Confero, near-duplicate file identifier

confero

Confero identifies files with a lot of data in common within a large set of files. Any long enough stretches of bytes, regardless of their position within the file. It usually won't help search for similar images - there are more specialised utilities for that - but it is very effective for many types of document. It will identify archives which contain the same files within, or different revisions of a document. For example, I used it to examine a large collection of downloaded web comic archives contained within zip files, and it identified instances where the same comic series had been included twice under two different titles.

It does this using a combination of variable-length chunking followed by Jaccard simularity comparison of the resulting chunk hashes.

Compiled for Windows, source for linux.

Windows compiled executable removed due to false positive on Windows Defender.

How it works

Confero finds similar files. It does this by combining three commonly-used algorithms.

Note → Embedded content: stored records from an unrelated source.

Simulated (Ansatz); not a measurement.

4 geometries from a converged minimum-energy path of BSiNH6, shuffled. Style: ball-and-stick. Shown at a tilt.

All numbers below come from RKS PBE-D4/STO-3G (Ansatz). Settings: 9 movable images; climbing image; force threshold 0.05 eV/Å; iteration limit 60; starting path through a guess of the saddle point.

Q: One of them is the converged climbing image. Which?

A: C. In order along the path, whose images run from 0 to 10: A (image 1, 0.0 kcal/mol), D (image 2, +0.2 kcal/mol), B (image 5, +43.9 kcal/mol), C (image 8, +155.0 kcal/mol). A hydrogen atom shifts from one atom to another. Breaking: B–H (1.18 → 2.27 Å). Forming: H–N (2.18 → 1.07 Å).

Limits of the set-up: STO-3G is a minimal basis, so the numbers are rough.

Step one: Each file is chunked using a variable-length chunking algorithm. This is built around a FNV-64 hash function. This isn't the absolute fastest possible - a cyclic polynomial would be a better choice for performance - but avoiding such mathematics makes the algorithm a lot easier to follow and test. The performance matters little, as the limiting factor is usually going to be reading from disk. Even used in this inefficient manner that reduces the speed by a factor of eight, FNV is still pretty fast.

Step two: Each chunk is then reduced to a hash integer, which is stored in a simple (k=1) Bloom table. The hash used for this is again FNV-64. There's no strict requirement this has to use the same hash, but the function is already present. The hash is taken modulo the number of buckets in the table, and the appropriate bit set. In this manner each file is reduced to a fixed-length signature. The size of these signatures is a trade-off: Too small and large files would have so many bits set their signature would be almost all ones leading to unacceptable levels of false matches. Too large a signature wouldn't produce any problems, but it would consume excessive memory resources.

Step three: Each pair of signatures is measured for similarity using Jaccard similarity as the metric. Any match over the threshold is output.

There are two tunable paramaters: Buckets (B) and threshhold (T). These are used to set a memory/accuracy tradeoff.